Today in the Federal Foreign Office, tribute is being paid to a foreign minister who decisively shaped Germany's history: Hans-Dietrich Genscher was Germany's chief diplomat from 1974 to 1992. The Federal Foreign Office is remembering its former head by holding an international symposium and officially opening the Genscher Foyer.
A “Titan among diplomats” who, if need be, could be “as tough as the leather of a Texas cowboy boot” - that is how former US Secretary of State James Baker remembered his German counterpart. For almost two decades, Hans-Dietrich Genscher was Germany's face in the world. With his far-sighted foreign policy, he paved the way not just for German reunification but also for the overcoming of the division of Europe as a whole.
Why was Genscher so successful as a champion of reconciliation? What can we learn today from his work to promote an order of peace spanning Europe? These were the questions dealt with by the international symposium in the Federal Foreign Office to honour the long-serving foreign minister. Diplomats, politicians and journalists discussed what conclusions could be drawn today from Genscher's political legacy.
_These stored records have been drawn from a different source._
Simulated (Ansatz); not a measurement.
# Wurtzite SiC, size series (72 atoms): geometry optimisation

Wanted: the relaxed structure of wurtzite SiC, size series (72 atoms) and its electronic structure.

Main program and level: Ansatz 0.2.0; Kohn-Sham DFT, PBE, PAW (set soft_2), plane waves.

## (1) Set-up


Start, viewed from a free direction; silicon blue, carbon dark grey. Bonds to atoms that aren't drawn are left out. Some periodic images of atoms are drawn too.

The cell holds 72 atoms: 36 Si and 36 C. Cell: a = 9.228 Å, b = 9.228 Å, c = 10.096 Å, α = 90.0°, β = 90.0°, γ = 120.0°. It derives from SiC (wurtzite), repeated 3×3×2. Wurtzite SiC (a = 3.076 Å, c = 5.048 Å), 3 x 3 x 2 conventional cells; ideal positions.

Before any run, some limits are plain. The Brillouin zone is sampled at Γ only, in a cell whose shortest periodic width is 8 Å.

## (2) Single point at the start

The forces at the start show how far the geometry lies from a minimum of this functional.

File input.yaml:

Courage and far-sightedness
“The name Hans-Dietrich Genscher stands for courage and far-sightedness,” Foreign Minister Gabriel declared. For him, at a time when we face new challenges on the European continent, Genscher's policy is a special inspiration. “Genscher's idea of a tolerant, liberal, free and surely also social Europe is one we can carry into the future,” Gabriel underscored.
“You recognise a good pilot by a steady hand not the loudest voice,” as one of Hans-Dietrich Genscher's mottoes goes. For Sigmar Gabriel, this approach points the way forward even today. “Hans-Dietrich Genscher's legacy also teaches us perseverance and patience,” as Gabriel emphasised. Negotiating pragmatically with difficult partners while being guided by binding values remains one of the most important challenges of foreign policy, as Gabriel pointed out.
Role model that set standards
Before the symposium, Foreign Minister Gabriel officially opened the new Hans-Dietrich Genscher Foyer. With this name, the diplomats in the Federal Foreign Office will have a constant reminder of a role model who through his actions set standards which also apply to the challenges of today.